We conclude that the record contains evidence sufficient to support the Board’s findings. Although the Board’s assertion that a *529"criminal investigation” encompasses a pending appeal is troublesome, the record supports the Board’s determination that Houston had a criminal reputation within the Department. The Board found that at least four individuals within the Department knew of Houston’s drug conviction at the time the Director filed the complaint in August 1990. In fact, the record indicates that at least 11 state police officers in the Springfield area knew of Houston’s criminal past at that time. The Board could have reasonably concluded that the knowledge of Houston’s criminal reputation by at least four departmental personnel sufficed for purposes of Rule 21.
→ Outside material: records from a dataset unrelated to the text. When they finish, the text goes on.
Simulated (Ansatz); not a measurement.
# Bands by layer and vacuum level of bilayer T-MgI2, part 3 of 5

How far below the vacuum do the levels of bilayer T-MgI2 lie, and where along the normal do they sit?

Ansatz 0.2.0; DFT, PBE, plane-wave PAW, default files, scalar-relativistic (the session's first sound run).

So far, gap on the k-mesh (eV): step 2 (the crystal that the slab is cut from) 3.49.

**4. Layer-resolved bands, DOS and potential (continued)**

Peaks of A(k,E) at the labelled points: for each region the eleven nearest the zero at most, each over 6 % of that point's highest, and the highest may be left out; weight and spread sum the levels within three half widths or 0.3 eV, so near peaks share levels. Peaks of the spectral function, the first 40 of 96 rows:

Moreover, the Board’s determination that Merrifield’s association with Houston and his lies about it tended to discredit the Department and impair its operations was not unreasonable. Merrifield maintained a regular and continuous relationship with an individual he knew was a convicted criminal. As the Board contends, this relationship may foster several problems within a law enforcement agency, such as creating conflicts of interest or the appearance of impropriety, and, thus, may serve as the basis for a Rule 7 violation. In addition, an officer’s untruthfulness clearly discredits the integrity and thwarts the efficiency of the Department, particularly where, as in this case, an officer lies during the course of a departmental investigation.

The Board, and not a reviewing court, is in the best position to assess how an officer’s conduct affects the Department’s operations, and a reviewing court may not simply reweigh the evidence and substitute its own judgment for that of the Board. See United Cities Gas, 235 Ill. App. 3d at 586, 601 N.E.2d at 1017 (agency decisions are "entitled to great weight as being the judgment of a tribunal appointed by law and informed by experience”). The circuit court erred by concluding that Merrifield’s conduct could not adversely affect the Department. The Board acted reasonably in determining Merrifield’s conduct was unbecoming an officer in violation of Rule 7. Based on the above, we cannot conclude the Board’s findings are against the manifest weight of the evidence.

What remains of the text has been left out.